Crisis? What crisis? ….. That seems to be the message German Chancellor Angela Merkel wanted to send out after a top-level coalition meeting in Berlin last night.
The talks between Merkel and the respective heads of the other two coalition parties – Horst Seehofer for the Christian Social Union (CSU) and Guido Westerwelle for the Liberals (FDP) - were headlined as "Crisis Summit" by the media.
And – tying in with the a TIME Magazine cover story about Merkel and her coalition woes AND sudden market rumors about her pending resignation last week – these talks in the chancellery last night seemed to gain more importance than should have REALLY been accorded them.
So it's hardly surprising that the outcome of this meeting was exasperatingly meager. The talks had taken place "in the best atmosphere", Merkel said last night; and that's all the official statements that were to be had.

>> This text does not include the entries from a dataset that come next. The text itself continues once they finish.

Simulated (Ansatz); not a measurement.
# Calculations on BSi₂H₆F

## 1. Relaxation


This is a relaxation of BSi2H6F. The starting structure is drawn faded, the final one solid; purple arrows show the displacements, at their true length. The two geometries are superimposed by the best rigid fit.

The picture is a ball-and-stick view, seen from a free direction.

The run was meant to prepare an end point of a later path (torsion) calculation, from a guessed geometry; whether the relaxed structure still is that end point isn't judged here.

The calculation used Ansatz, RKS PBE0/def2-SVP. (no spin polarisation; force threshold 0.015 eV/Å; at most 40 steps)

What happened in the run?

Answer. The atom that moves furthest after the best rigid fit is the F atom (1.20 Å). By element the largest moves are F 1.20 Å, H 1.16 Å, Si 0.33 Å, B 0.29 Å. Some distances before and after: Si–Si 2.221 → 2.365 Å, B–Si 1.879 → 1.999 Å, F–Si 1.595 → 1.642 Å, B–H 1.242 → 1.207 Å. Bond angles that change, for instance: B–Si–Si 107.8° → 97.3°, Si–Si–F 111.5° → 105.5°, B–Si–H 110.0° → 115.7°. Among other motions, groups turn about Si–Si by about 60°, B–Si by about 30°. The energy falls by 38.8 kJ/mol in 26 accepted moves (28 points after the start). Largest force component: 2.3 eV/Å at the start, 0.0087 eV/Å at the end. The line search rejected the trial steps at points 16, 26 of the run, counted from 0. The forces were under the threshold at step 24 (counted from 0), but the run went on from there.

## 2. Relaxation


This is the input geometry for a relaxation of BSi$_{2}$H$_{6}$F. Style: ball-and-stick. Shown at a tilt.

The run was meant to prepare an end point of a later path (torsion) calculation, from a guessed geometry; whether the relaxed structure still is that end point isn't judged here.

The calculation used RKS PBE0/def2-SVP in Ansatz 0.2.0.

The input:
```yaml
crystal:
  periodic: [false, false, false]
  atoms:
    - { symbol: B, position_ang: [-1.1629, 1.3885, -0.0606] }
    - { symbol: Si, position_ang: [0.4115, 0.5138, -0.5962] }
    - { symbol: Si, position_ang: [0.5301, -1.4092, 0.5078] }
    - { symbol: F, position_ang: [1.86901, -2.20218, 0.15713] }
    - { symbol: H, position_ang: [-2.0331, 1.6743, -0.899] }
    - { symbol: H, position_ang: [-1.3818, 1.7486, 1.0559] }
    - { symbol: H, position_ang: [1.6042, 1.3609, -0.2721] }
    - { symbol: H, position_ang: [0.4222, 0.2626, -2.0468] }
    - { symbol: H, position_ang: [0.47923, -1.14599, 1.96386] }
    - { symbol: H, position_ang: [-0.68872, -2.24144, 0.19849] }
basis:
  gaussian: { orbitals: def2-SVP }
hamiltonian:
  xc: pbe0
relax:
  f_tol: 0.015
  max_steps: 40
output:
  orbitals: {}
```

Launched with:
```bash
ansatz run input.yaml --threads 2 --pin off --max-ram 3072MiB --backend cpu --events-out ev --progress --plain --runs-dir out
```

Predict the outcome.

Merkel had done her level best to settle the festering tax debates within her tri-party coalition ahead of the weekend's meeting by publicly declaring that the tax cuts laid down in the coalition treaty would indeed been delivered.
That should have appeased the rebellious Liberals who keep hammering home that one mantra "tax cuts, tax cuts, tax cuts" as the one and only cure for the German economy.
It SHOULD have, and for the time being it has. But the cameras hadn't quite turned away from the collective smiles and the "in the best atmosphere" declaration, when prominent CDU members pointed out that "whoever was demanding tax cuts will also have to provide plans to finance them." Which is, of course, something economists also keep pointing out.
"Let's face it, with the budget and debt situation – not only in Germany, but also in the rest of Europe and indeed the world – it's very unlikely that any country can grow itself out of the debt pit", said Alexander Kockerbeck, senior analyst for sovereign debt at Moody's in Frankfurt.
And THAT means tax cuts will remain a questionable and expensive remedy for curing the German economy.
In any case, Frau Merkel will have to brace herself for an ongoing trench war within her tripartite coalition about the course Germany is supposed to take in order to steer itself out of the economic crisis. AND for a bumpy three years in her second term in office.